Means are provided for supplying compressed air to the first or
input well, and for igniting the combustible material in formation
F, at the first well.
Means are provided at the second or output well for collecting
gaseous and liquid products of the burning operation. They are
brought to the surface and utilized in any selected manner. It is
well-known that, as air is pumped into the input well, the flame
will be maintained and the rock will be heated to the point where
the combustible material will ignite continuously so long as
additional air is provided. Thus, depending upon the total
integrated volume of air pumped into the first well, the flame
front will have advanced outwardly, in a more-or-less circular
configuration, and will progress outwardly, dependent upon the
configuration of the formation, and the porosity and permeability,
etc. of the formation.
In this method of detecting the presence and passage of a flame
front, use is made of the phenomenon that, as the formation is
burned, the volume of material within the formation will be reduced
by the volume of material burned. Some of the hydrocarbons will be
converted to gaseous products which will move forward ahead of the
flame front. Other products, such as liquid hydrocarbons, will be
forced radially outwardly by the pressure of the air supply, so
that the overburden will then be less supported, and will slump,
and come to rest on the remaining non-combustible materials, such
as sand, or shale particles, etc.
As the overburden slumps in the formation, there will be a
consequent, and similar, slumping at the surface of the earth.

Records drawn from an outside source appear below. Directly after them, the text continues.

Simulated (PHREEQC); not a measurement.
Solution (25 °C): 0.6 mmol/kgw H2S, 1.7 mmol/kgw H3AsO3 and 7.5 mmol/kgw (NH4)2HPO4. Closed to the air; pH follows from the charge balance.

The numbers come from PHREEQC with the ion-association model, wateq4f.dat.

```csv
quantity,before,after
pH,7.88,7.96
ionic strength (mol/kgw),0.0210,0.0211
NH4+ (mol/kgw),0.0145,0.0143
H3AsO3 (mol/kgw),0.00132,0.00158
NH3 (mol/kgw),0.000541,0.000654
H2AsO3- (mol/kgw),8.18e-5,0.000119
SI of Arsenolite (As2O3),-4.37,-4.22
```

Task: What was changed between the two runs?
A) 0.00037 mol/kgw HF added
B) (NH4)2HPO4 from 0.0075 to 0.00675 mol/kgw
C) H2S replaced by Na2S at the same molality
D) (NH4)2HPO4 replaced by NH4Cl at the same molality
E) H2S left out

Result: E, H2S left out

Although this surface slumping may be quite small, it will be
detectable by the sensitive tilt meters which are available on the
market.
The process of instrumentating and observing the combustion
operation involves positioning in shallow bore holes, at or near
the surface of the earth, a plurality of sensitive tilt meters,
which are spaced apart in at least one linear array, aligned with
the radius between the first well and the second well. Preferably,
in a complete survey of the underground operations, with a single
well input, the operation will involve a plurality of radial arrays
of tilt meters, all centered at the air input well. The arrays
would be preferably, equiangularly-spaced around the first well so
as to better detect the progress of an assumed circular burning
front.
Generally, the tilt meters are designed with two orthogonal
directions of sensitivity and these instruments should preferably
be positioned so that one of these directions is colinear with the
line of array, so that maximum sensitivity of tilt is available in
the direction of the radius between the first and second wells.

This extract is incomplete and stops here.